Egyptians began electing their president in a two-day presidential run-off amid tension on Saturday.

In what many call as the lesser of the two evils, the presidential candidate Mohammed Mursi belongs to the Muslim Brotherhood; he faces Mubarak's ex-aide Ahmed Shafiq.

Reports from the region suggest that voters were not as enthusiastic as during the first round of elections. Some activists were even seen urging people to boycott the elections.

Whoever is chosen will become the first-ever elected president in the history of Egypt.

The Supreme Constitutional Court in Cairo dissolved parliament two days ago and allowed Mubarak's man to contest the elections which provided a twist to the long tale.

Power will be handed over to the newly-elected president at the latest by 1 July, pledged the ruling Supreme Council of the Armed Forces (SCAF).

The largest populated country in the Arab world will be having a new president with neither a parliament nor a constitution in place. Either Mursi or Shafiq has a mammoth task ahead of him in taking control of the country.

It is also expected that the parliament-appointed assembly to draft the constitution may be dissolved.

However, the ruling military SCAF has been constantly accused of trying to hold the reins of power even after the elections by these moves.

"This series of measures shows that the Supreme Council of the Armed Forces, the head of the counter-revolution, is adamant to bring back the old regime and the presidential elections are merely a show," said a joint-statement released by six parties and movements in Egypt reported the BBC.

The situation looks bleak as the presidential contest narrows down to two members of extreme ideologies.

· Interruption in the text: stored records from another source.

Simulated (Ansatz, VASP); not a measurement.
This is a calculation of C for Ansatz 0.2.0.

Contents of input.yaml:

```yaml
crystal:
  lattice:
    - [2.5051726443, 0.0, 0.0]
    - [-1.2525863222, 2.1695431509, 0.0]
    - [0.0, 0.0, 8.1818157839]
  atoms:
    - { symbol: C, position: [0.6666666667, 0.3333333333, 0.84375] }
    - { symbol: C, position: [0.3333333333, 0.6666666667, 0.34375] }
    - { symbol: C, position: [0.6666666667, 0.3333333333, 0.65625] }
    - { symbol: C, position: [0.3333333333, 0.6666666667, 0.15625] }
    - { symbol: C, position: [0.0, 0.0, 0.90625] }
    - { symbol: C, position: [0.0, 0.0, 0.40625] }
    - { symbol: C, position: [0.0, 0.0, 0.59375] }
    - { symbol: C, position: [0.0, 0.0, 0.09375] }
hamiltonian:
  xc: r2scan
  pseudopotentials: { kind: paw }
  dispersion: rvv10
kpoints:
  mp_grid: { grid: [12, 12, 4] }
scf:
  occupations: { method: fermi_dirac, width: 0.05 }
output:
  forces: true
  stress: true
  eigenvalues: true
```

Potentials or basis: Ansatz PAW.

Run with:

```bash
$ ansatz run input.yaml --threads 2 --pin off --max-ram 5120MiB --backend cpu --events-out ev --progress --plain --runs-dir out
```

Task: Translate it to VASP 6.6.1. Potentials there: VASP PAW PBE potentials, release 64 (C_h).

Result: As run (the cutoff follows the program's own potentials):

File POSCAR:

Shafiq was prime minister in the Mubarak's regime while Mursi promised to bring radical Islamist rule back in Egypt, leaving the Egyptians little to choose from. The first round of election in May witnessed candidates across a cross-section of the political spectrum ranging from secularists to moderate Islamists to radical Islamists.

"I will vote for neither the one nor the other. I don't want either of them to be my president. I feel disgusted, the revolution has been spoiled," said a frustrated 28-year-old voter, Sayyed Mohammed Ahmed, according to Reuters.